20. “Meat. Even though I haven’t gone fully vegetarian as I believe everything is best in moderation, I stopped buying meat as a part of grocery shopping with my roommate and we already save a ton of money by replacing it with beans and grains. Now I only eat meat when I really want it, at a good restaurant, when it’s worth the money, and not at home because I have it and need to eat it before it goes bad.” – Rachel

21. “Lipstick in any shade but a nude-ish mauve. I used to buy these experimental colors and absolutely never wear them because I feel uncomfortable and unattractive in like, bright red or deep blackberry lip colors. I stick to my boring, natural shades now and wear those things down to the nub.” – Hope

Image via Unsplash

In-Post Social Banners-04
  • I love this. A few things I cut out and don’t miss

    cable – $100 a month, cut this out five years ago
    daily skinny vanilla latte – $4 a day on weekdays, now I buy maybe one a month – I switched to tea, much better for me!
    tolls: if i’m not driving to make money, I take the normal route and plan the timing so I don’t get stuck in traffic. I only spend $6 a week on tolls now vs $20 a week average before
    bags: this one may be a little controversial but I love bags and I used to buy cheaper bags like every other month. I stopped doing that and chose to invest in more expensive classics that will last a long time and won’t go out of fashion
    wine: stopped buying my weekly bottle – $10 saved a week

    • Liz

      I stopped buying cheap bags too. I bought one expensive and classy looking bag that I use daily. It’s held up well and is versatile!

  • Jack

    Not even joking, this article made my heart flutter because these are all EXCELLENT and I wish I could chat to all of these people! It’s also not your typical “just don’t have brunch” article.
    To #2 the nail polish girl…someone once told me that unpainted toenails were “disgusting” so I FEEL YA. What kind of madness is that?!

    • Miss Meg

      THIS so hard. They’re my feet, what do you expect them to look like!?

    • Judith

      Also, they’re really deciding something based on the tiny surface of your pinky toenail… My usual response is something like “I’m really sorry, I don’t really have the time for that, I work a lot.” Sarcasm aside, I really don’t understand how people have the time to get everything done *and* get their toenails done. It would be so far down on my list of priorities that I’d need a separate notebook for it. I’d love to get a look at other people’s list of priorities though, it should be interesting how different we all rate things.

  • Lava Yuki

    After I started earning my own money and daddy bank being cut off, I stopped spending a lot of things.
    Coffee every day: £2-2-50- changed to just the weekend.
    Buying lunch everyday£10- changed to just the weekends.
    Fresh Seabass: £5-6
    Monthly Shellac Nails: £27
    Monthly deep tissue massages: £50
    High end skin care from brands like Clinique and Shiseido: £££
    Opting for second hand books off Amazon instead of new books in local bookstores.

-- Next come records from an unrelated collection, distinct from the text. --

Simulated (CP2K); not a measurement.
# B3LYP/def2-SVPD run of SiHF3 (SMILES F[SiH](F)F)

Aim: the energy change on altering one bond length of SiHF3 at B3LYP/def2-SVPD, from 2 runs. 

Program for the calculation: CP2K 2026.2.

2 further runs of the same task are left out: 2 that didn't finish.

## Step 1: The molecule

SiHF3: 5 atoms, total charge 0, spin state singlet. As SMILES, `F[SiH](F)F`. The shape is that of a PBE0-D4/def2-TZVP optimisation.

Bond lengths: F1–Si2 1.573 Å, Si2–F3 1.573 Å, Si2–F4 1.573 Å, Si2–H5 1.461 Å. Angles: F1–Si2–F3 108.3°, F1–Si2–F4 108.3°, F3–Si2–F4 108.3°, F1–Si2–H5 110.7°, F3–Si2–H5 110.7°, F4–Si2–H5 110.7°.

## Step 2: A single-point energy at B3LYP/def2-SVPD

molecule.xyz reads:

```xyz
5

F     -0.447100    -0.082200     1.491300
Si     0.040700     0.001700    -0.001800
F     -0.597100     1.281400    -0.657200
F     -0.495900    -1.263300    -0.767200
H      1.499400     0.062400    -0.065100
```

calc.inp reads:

    Also now that I live within walking distance from work, I save about £150 on transport per month.

    • Lauren

      All of these are great but I always think it’s worth the cost to buy books from local bookstores instead of Amazon

      • The second hand books on Amazon are almost always listed by independant bookstores on Amazon market place. That’s where I buy most of my books, too!

  • Ella

    Dismantling the patriarchy one unpainted toe nail at a time!

  • Lauren Pemberton

    I haven’t bought paper towels in years. We just use washable kitchen rags. If a rag get too ripped up or used to clean something gross, we toss it. And we can always buy a new 24 pack for $4. I feel like it’s good for the environment but I know it is good for my bank account.

  • Erin C

    I think the author may be confusing a-line skirts with circle skirts, but otherwise it’s an excellent point. We all buy “aspirational” clothing for who we aspire to be instead of who we are.

  • Judith

    Thumbs up to #20. I cut out meat from my groceries a few years ago because you can’t really leave it in the fridge for weeks like you can do with (for example) tofu and preparing it can become kind of a hassle. So I still eat meat but I very rarely make it myself. This way I also don’t feel guilty for getting the occasional burger or shawarma.

  • Mireille Cecil

    Ditto boutique fitness classes. I’ve been doing an hour + yoga for the last month by downloaded the Down Dog app for free. I plan on paying for the full membership for all the features but that’s just $60–half of what you’d pay for an unlimited yoga subscription! It’s the closest thing I’ve gotten to a studio class at home.